The term “Islamic finance” refers to a system of financing or financial activity that is consistent with Islamic rules and principles. The model outlined under the Islamic finance is generally based on two main pillars, namely the sharing of profit and loss; and the prohibition of charging interest. There are several modes of financing currently being used in Islamic finance practice, certain of which can be considered as similar to conventional banking products. However, the main rule dominating the financial instruments in Islamic finance is the prohibition of recovering interest, which gives rise to the essential mode of financing based on the deferred sale of a commodity, namely “Murabaha”.
Murabaha, which was originally a contract of sale in which a commodity is sold on profit, has been modified for application in the financial sector and has thereby become the single most popular technique of financing amongst Islamic banks all over the world. A Murabaha transaction is completed in two stages. In the first stage, the client requests the financial institution to undertake a Murabaha transaction and promises to buy the commodity specified by him if the bank acquires the same commodity. In the second stage, the client purchases the good acquired by the bank on a deferred payment basis and agrees to a payment schedule. In sum, the Murabaha transaction consists of two sales contracts, one through which the bank acquires the commodity, and the other through which it sells it to the client.
The Murabaha form of financing is widely used by Islamic banks to satisfy various kinds of financing requirements. It is used to provide financing in a variety of diverse sectors (e.g. in consumer finance, for the purchase of consumer durables such as cars and household appliances; in real estate, to provide housing finance; and in the production sector, to finance the purchase of machinery, equipment and raw material).
Turkey has been institutionally utilizing Islamic finance techniques since the late 1980s through financial institutions known as “Special Finance Houses” (Özel Finans Kurumu), which became the “Participation Banks” (Katılım Bankası) with the enactment of the Banking Act No. 5411 (“Banking Act”) on 1 November 2005. There are currently four participation banks operating in Turkey, whose activities are under the supervision of the Banking Regulation and Supervision Agency. Participation banks are authorized by the Banking Act to collect deposit funds from the public under the “profit-and-loss participation accounts” and the “special current accounts”. The profit-and-loss accounts can be considered as a version of the Islamic finance instrument known as the “Mudaraba”, where the bank utilizes the funds deposited by account holders and that are accumulated in a pool for specific business activities. Any profits earned are shared between the account holder and the bank, in proportion to an agreed ratio.

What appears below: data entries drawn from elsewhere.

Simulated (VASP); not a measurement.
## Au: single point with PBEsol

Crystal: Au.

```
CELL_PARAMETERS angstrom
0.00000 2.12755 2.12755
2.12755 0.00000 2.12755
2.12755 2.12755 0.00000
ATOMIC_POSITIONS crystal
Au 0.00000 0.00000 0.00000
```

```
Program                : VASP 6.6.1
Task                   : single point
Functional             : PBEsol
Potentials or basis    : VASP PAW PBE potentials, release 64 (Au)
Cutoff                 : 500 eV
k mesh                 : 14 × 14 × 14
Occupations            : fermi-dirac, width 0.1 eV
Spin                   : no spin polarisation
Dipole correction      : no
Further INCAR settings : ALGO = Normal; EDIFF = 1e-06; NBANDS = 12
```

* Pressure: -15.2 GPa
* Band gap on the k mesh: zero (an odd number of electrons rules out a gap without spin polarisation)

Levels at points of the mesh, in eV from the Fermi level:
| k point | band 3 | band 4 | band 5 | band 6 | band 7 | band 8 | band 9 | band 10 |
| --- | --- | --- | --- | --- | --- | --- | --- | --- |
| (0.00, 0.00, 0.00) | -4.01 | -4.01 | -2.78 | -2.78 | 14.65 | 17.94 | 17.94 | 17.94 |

Participation banks mainly offer two types of financing. The first is Murabaha, under which the funds are made available to companies in need of capital. The other is financial leasing, with terms similar to those offered by other leasing companies.
Apart from the institutionalized Islamic finance activities described above, a large number of syndicated loans in the form of Murabaha were made available to major Turkish companies such as Turkcell, Petrol Ofisi and Vestel in recent years. Under these transactions, the companies mentioned were provided with syndicated loans in the Murabaha form made available by credit consortiums consisting of financial institutions from the Persian Gulf region, led by the major actors of the global financial market. Considering that rising oil prices cause considerable capital accumulation in the Gulf Region, the Murabaha syndications can be considered as serious financing alternatives for Turkish companies.